Album Remarks & Appraisals:

The soundtrack to BBC/PBS television series "Wolf Hall" brings King Henry VIII's court to life with dances and songs - some of which were composed by the monarch himself. Filmed in England's great historic houses, the series features specialist early musicians playing live on set. All the Tudor Music for the production has been carefully sourced and arranged by Claire van Kampen, and recorded with the Musicians of Shakespeare's Globe at London's Abbey Road Studios. Ms. Van Kempen was formerly Director of Theatre Music at Shakespeare's Globe Theatre from its opening in 1997 until 2005. In 1986 she joined the Royal Shakespeare Company and the National Theatre, the first female musical director with either company. In 1990, she co-founded the theatre company Phoebus Cart, with her husband Mark Rylance.

Album Notes

Audio Mixer: Andrew Dudman.

Liner Note Author: Claire van Kampen.

Recording information: Abbey Road Studios, London, England.

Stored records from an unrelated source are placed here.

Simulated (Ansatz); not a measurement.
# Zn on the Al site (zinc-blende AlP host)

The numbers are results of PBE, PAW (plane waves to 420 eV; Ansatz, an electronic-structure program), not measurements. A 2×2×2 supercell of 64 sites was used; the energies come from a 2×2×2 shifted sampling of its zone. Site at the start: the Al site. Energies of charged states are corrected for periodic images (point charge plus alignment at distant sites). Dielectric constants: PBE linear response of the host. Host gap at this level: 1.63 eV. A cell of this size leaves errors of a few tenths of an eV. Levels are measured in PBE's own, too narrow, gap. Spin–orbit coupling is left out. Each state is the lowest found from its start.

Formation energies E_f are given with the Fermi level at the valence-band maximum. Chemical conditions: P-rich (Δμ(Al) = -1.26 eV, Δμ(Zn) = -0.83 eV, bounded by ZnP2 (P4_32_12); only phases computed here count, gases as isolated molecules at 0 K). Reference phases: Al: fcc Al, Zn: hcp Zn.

The BBC television miniseries Wolf Hall, based on the stories of Henry VIII and Thomas Cromwell via the Booker Prize-winning novels of Hilary Mantel, has been successful on both sides of the Atlantic, and part of the reason is its musical score. The music has two components, a contemporary original score by Debbie Wiseman and a group of Tudor-era pieces, more or less closely keyed to the action, researched and arranged by Claire van Kampen. It is only the latter you get here, and the way the two scores work together is part of the appeal. However, van Kampen's accomplishment is considerable in itself: she has discarded the official coded language of Renaissance music going back through decades of British film music in favor of the real thing, and to see this done, and see it work, is a marvelous thing. Van Kampen is a music director at Shakespeare's Globe Theatre, and she has a knack for joining music and action. The graphics do not tell you what the music is. Renaissance music fans will recognize many as the familiar English, French, and Netherlandish dances that formed the center of the English court repertory, and there is one tune ("Alas What Should I Do," track seven) apparently composed by Henry himself. But the album is not aimed at people already familiar with Renaissance music, but at people who've never heard the real thing, and there's a case to be made for not cluttering things up with a lot of unfamiliar names. One could quibble with some of van Kampen's ensemble choices, but nothing is much distorted from state-of-the-art practice. A nice item for anyone who has enjoyed the series or is just looking for an enjoyable half hour of Renaissance dance music: the disc is short, and there was room for more music, either Wiseman's or not. ~ James Manheim


In Sheep's Clothing
WOLF HALL Via Records

Even the best soundtrack recordings can be problematic; in the case of a show like “West Side Story” or ”Annie”, individual songs (whatever their original purpose in moving forward a plot or establishing character) can stand alone.
Background music, on the other hand, is less successful taken out of context precisely because, like costuming, lighting, etc. its function is to help establish context.
This particular soundtrack recording features music from the BBC/PBS series “Wolf Hall”. Performed by the Musicians of Shakespeare’s Globe, these Tudor period pieces were sourced and arranged by Claire van Kampen.
Unfortunately, the results are, in this case, decidedly mixed. While both the musical performances and recorded sound quality are first rate, the cumulative effect of the song selection and sequencing, with 5 of the 20 tracks timing out at under a minute, is more disjointed pastiche than completed score.
Nor is any of this helped by the liner notes, which are equal measures of series plot synopsis, Wikipedia-style Henry VIII bio, and self-congratulatory production company puff piece. Instead of bragging about “…the considerable extra expense…” involved in filming the musicians playing live (when, in fact, the actual recording on offer here was done at Abbey Road studios), it might have been preferable to credit the composers. We’re twice told, for example, that some of the songs “…were composed by the monarch himself…”, but never given a clue as to which ones.
This soundtrack recording of music from “Wolf Hall” may appeal as a souvenir to die-hard fans of the series, but anyone seriously interested in the music from this period will have to look elsewhere for enlightenment.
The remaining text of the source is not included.